Black money drives the IPL

Back in 1967, the then Indian finance minister Morarji Desai had the brilliant idea of raising taxes well beyond their existing level; the maximum marginal tax rate was raised as high as 97.75 percent.

Desai, who was better known for drinking his own urine, reasoned that people would pay up and that India’s budgetary problems would be more manageable.

Instead, the reverse happened. India has always had a problem with undeclared wealth, a kind of parallel economy which is called black money. The amount of black money increased by leaps and bounds after Desai’s ridiculous laws were promulgated.

Seven years later, in 1974, the new finance minister Y.B. Chavan brought down rates by some 20 percentage points, but by then the damage had been done. The amount of black money in India today is estimated to be anything from 30 to 100 times the national budget.

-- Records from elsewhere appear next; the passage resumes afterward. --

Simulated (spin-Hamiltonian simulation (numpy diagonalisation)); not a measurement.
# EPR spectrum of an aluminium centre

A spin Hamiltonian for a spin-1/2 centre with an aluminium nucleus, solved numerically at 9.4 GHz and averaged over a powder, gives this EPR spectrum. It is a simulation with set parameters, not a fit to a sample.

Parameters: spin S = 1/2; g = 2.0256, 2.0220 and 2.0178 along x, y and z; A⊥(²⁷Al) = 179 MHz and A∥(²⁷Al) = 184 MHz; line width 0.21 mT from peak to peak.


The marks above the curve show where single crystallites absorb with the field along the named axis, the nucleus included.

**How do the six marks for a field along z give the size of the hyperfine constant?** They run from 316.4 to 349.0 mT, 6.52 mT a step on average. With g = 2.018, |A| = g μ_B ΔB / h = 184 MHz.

No deal of any size in India can be done without paying part of the price under the table. I had great difficulty in 2004 in selling a flat I owned, simply because I wanted all the money paid above the table. And that flat was being sold well below the market rate so that I could complete the deal soon and return home. But without a black money component, nobody wants to do a deal.

Given this background, it is not surprising that the Indian Premier League, a cricket competition that is played every year and which has been in existence since 2008, pays its players — who come from every cricket-playing country — huge sums for a few weeks of Twenty20 cricket. The government pretends to be surprised about this and often vows to investigate the issue but is really not bothered; instead it is happy that black money is being converted to legal tender.

Industrialists own teams and pump their black money into paying the players. They gain a measure of publicity, both for themselves and their companies. And that is something they love. After all, black money is not of much use unless can utilise it.

In India, corruption is a way of life. You have to pay to get anything and everything done, even to get a proper bill for your monthly consumption of electricity. The symbol of one of India’s main political parties, the Congress (I) is the hand; it would be better to make it an outstretched hand because that is what one encounters in India right from the moment one gets off the plane.

Hence for anyone to say that black money has no role in the IPL is akin to saying that people do not need to breathe in order to live.